Hong Kong -Asian markets retreated on Tuesday as investors took advantage of a quiet trading day to take profits after a healthy run-up over the past week.
Energy firms continued to be buffeted by tumbling oil prices, with Sydney-listed firms including Santos and BHP Billiton taking the biggest hit.
Tokyo slipped 0.40%, Hong Kong fell 0.84%, Sydney shed 1.10% and Shanghai eased 1.47%, while Seoul was 0.42% lower.
With few catalysts to drive business traders took a breather after running up impressive gains so far this month, helped by a string of upbeat US data and expectations China will unveil more economy-boosting measures.
Wall Street eased, with the Dow falling 0.59%, the S&P 500 down 0.73% and the Nasdaq off by 0.84%.
Tokyo, which has surged since the Bank of Japan in October widened its stimulus programme, eased as the yen ticked up against the dollar.
The greenback bought ¥120.66 compared with ¥120.78 in New York on Monday afternoon.
However, the US unit is still at seven-year highs and analysts are predicting further advances as the Federal Reserve considers an interest rate hike.
"Market conviction is growing in a Fed rate hike next year," said Joe Manimbo, senior market analyst at Western Union Business Solutions.
"Still, dollar rallies could get undercut by market profit-taking on its torrid strength while relatively low US yields risk limiting its rise."
In other forex trade the euro bought $1.2316 and ¥148.63 against $1.2308 and ¥148.65 in US trade.
Oil prices fell further to fresh five-year lows, battered by Opec's decision last month to maintain its output levels despite a global supply glut.

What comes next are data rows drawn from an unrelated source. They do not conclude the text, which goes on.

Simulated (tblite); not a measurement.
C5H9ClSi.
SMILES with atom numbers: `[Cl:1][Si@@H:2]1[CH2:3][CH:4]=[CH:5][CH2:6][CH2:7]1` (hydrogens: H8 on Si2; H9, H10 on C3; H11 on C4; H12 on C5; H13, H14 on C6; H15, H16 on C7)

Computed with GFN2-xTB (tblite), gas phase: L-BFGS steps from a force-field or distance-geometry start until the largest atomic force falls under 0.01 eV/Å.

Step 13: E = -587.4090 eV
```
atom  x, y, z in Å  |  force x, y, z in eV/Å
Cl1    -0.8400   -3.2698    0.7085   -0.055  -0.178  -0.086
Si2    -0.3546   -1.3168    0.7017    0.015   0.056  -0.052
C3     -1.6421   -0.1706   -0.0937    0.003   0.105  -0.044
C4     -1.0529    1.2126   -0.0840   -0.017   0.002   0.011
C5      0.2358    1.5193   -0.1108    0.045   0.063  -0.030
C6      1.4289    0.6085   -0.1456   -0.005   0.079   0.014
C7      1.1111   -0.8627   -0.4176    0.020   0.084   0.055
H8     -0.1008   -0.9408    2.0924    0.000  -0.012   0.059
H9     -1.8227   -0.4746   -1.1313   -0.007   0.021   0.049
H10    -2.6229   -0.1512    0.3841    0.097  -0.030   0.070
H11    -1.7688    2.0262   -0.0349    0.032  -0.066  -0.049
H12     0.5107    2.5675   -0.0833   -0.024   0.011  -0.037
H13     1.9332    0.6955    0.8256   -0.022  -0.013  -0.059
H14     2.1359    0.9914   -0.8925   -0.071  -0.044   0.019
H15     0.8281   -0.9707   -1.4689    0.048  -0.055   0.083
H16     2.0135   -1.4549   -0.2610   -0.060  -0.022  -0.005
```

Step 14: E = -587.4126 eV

US benchmark West Texas Intermediate for January delivery fell 22 cents to $62.83, while Brent crude was down 16 cents at $66.03.
The weak oil prices hit energy firms, with Sydney-listed BHP down 3.5% and Santos off 8.2%, while Woodside lost 2.3%.
In Hong Kong CNOOC shed 3.4% and PetroChina was 2.2% lower.
Gold was at $1 200.71 an ounce compared with $1 195.20 late on Monday.